The EPA isn’t About Environmental Protection, it’s About Extortion

The Environmental Protection Agency (EPA) is one of those agencies that are deemed absolutely critical by most environmentalists. These tree huggers claim that the environment would be totally destroyed by evil corporations if it wasn’t for the EPA stepping in and protecting our fragile planet. What most environmentalists never do is actually look at what the EPA does because if they did they would see that the EPA isn’t in the business of protecting the environment, they’re in the business of extortion. Case in point a couple purchased a piece of land and started construction on a home until the EPA stepped in and threatened the couple with absurdly high fines unless they paid a fee to ask permission to build on the land:

Just imagine. You want to build a home, so you buy a $23,000 piece of land in a residential subdivision in your hometown and get started. The government then tells you to stop, threatens you with $40 million in fines and is not kidding.

That’s the case now before the U.S. Supreme Court, with briefs being filed today by the Pacific Legal Foundation on behalf of a Priest Lake, Idaho, family, Chantell and Mike Sackett.

See the couple made the mistake of buying an unassuming piece of land in a development that wasn’t located in any wetland registry. The EPA decided all of this was irrelevant and are treating the property as protected wetland:

The case developed when the Sacketts bought a .63-acre parcel of land for $23,000 in a subdivision in their hometown of Priest Lake, Idaho. The land is 500 feet from a lake, had a city water and sewer tap assigned, had no running or standing water and was in the middle of other developed properties.

[…]

Chantell reported she was told by the EPA that if “you’re buying a piece of property you should know if it’s in wetlands.”

“I started to do research. I said, ‘So how do I find this piece of property in the wetlands [registry]’? And she said, ‘Here’s the coordinates.’ When I actually pulled up the coordinates, it’s not there.”

Apparently you’re just supposed to know that a piece of land is protected even if it’s not listed in any registry of protected lands. If this piece of property is protected then the government should have noted as such by placing it in their registry. Remember how people say that ignorance of the law is no excuse for breaking it? How the fuck are you supposed to know you’re violating the law when there is no information available that would alert you to such?

Either way when you look a bit more into the story you’ll see that this move by the EPA has nothing to do with protecting a piece of wetland but instead it has everything to do with demanding the peasants pay their tribute to the ruling king:

So the Sacketts went to court, only to be told the courts can’t address a decision like this, as it’s an administrative decision. The couple would have to meet the demands of the “compliance order” and pay the $250,000 to apply for a building permit, then challenge the eventual decision.

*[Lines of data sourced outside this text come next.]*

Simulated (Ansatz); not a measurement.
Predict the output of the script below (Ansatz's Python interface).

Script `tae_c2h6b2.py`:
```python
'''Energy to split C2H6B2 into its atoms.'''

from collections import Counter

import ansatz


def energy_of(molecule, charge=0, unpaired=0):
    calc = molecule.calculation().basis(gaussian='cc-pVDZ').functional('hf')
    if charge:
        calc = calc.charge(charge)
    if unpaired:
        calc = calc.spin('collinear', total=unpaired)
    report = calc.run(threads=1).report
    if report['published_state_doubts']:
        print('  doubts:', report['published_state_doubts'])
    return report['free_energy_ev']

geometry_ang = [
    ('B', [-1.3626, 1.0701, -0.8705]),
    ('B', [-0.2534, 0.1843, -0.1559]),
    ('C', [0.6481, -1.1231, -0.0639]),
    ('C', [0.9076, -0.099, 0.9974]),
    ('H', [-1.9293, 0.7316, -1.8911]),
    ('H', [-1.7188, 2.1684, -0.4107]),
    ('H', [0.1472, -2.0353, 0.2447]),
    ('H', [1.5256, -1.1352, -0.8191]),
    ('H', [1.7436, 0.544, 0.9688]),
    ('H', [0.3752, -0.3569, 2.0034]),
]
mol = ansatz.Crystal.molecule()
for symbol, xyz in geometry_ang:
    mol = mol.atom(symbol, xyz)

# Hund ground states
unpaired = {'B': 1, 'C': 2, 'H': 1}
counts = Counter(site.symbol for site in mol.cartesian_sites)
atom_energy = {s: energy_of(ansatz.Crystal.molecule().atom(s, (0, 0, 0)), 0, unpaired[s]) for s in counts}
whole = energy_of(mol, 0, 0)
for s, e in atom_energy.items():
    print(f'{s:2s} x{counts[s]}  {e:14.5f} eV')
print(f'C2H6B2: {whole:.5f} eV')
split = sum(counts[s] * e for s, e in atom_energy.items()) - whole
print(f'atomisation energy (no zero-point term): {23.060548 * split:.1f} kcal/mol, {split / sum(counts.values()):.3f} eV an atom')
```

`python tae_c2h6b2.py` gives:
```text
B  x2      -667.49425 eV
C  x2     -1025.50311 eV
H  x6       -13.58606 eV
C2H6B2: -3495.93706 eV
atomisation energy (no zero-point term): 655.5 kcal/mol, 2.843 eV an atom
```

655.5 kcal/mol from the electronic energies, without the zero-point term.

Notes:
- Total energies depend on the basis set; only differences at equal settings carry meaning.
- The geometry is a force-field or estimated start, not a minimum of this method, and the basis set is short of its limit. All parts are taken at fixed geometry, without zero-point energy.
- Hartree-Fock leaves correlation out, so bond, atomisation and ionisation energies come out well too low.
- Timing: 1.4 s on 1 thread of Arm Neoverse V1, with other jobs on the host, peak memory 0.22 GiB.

Or they could expose themselves to $37,500 per day in fines by refusing to cooperate.

If the couple pays $250,000 for a permit I’m sure the EPA will suddenly see that it’s OK for the couple to build there. That’s usually how these government extortion schemes work. First the government waits for you to take an apparently legal action, then they step in and threaten you with fines for violating some obscure law, and finally they tell you if you pay them for a permit (which is always cheaper than the fines you’re facing) the entire mess will go away.

You know what the most sickening part about this story is? Tax dollars stolen from you and me are being used to steal even more money from other people.